Cai Xia Expelled from the CCP, Calls Xi “a Mafia Boss” and the Party “a Political Zombie”

19 / 08 / 2020

The former top ideologue at Central Party School says Xi Jinping should go. Kicked out of the CCP and deprived of her retirement benefits, she can soon be arrested.

by Massimo Introvigne

Cai Xia
Cai Xia (Photo: RFA)

Handcuffs and a judge’s hammer. Never known for its subtlety, the CCP propaganda organ Global Times used these images to illustrate an article of August 17 about Cai Xia. The Global Times calls her a “top Party School retired professor,” and announces that she has been expelled from the CCP and deprived of her retirement benefits. The handcuffs may indicate her future, although rumors are that Cai is currently abroad.
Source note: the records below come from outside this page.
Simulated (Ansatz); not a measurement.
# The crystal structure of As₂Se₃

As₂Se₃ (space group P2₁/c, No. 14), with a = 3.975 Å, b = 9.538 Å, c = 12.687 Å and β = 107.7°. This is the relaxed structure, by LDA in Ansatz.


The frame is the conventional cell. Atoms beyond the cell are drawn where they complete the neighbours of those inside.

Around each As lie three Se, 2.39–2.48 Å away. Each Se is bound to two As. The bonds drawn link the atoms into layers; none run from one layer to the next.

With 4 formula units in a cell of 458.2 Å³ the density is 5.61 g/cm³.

Once a top CCP ideologue, Cai became controversial in recent years for defending figures who were expelled from the Party or jailed without due process. She crossed the red line in May with a video where, although carefully avoiding the name “Xi Jinping,” she discussed somebody who has hijacked the CCP and made a mockery of the Chinese Constitution. China Digital Times has published an English translation of her speech.

Cai described “one person, a central leader who has grasped the knife handle [police apparatus], the gun barrel [military], and faults within the system itself—that is: one, corruption among the officials; and two, the lack of human rights and legal protection for Party members and cadres. With these two grasped in his hands, he has turned 90 million Party members into slaves, tools to be used for his personal advantage. When he needs it, he uses the Party. When he doesn’t need it, Party members are no longer treated as Party members. He can easily put you somewhere and label you as a corrupt official.”

Currently, “the whole Party [is] revolving around one person. Can you even still call this a political party? It is no longer a political party, and hasn’t been one for a long time. It is just a tool in the hands of a mafia boss.Therefore, this party has become a political zombie.” Cai called on the other members of the ruling CCP elite to be brave and “replace the person,” to avoid “another period of major chaos.”

However, replacing “the person” would only be “the first step.” Cai is still talking about the violated human rights of the members of the CCP, not of all Chinese. Yet, she is no longer persuaded by the ideology, and claims that “Socialism with Chinese Characteristics” has made the CCP “the laughing stock of the world.”

Offering an implicit answer to those in the West who claim that China is not Communist because it has a market economy, Cai reminds her audience that the latter includes a factor market and a commodity market. China can give the impression of having moved to market economy because it has introduced some private property (in the hands of selected “friends” of the CCP) in the commodity market, but the factor market is still firmly socialist, i.e. the CCP controls the resources (factors) crucial for the productions of goods and services.

The fact that under “the person” state control is increasing rather than decreasing, concludes Cai, “tells us that this system is going nowhere. It is useless to try and change it. Fundamentally speaking, this system must be abandoned. As for the reform we are talking about, it is no longer about changing within the framework of the current system.”

These considerations would appear obvious to many readers of Bitter Winter. But the interesting part is that they come from the mouth of a lady who was until recently a powerful CCP ideologue.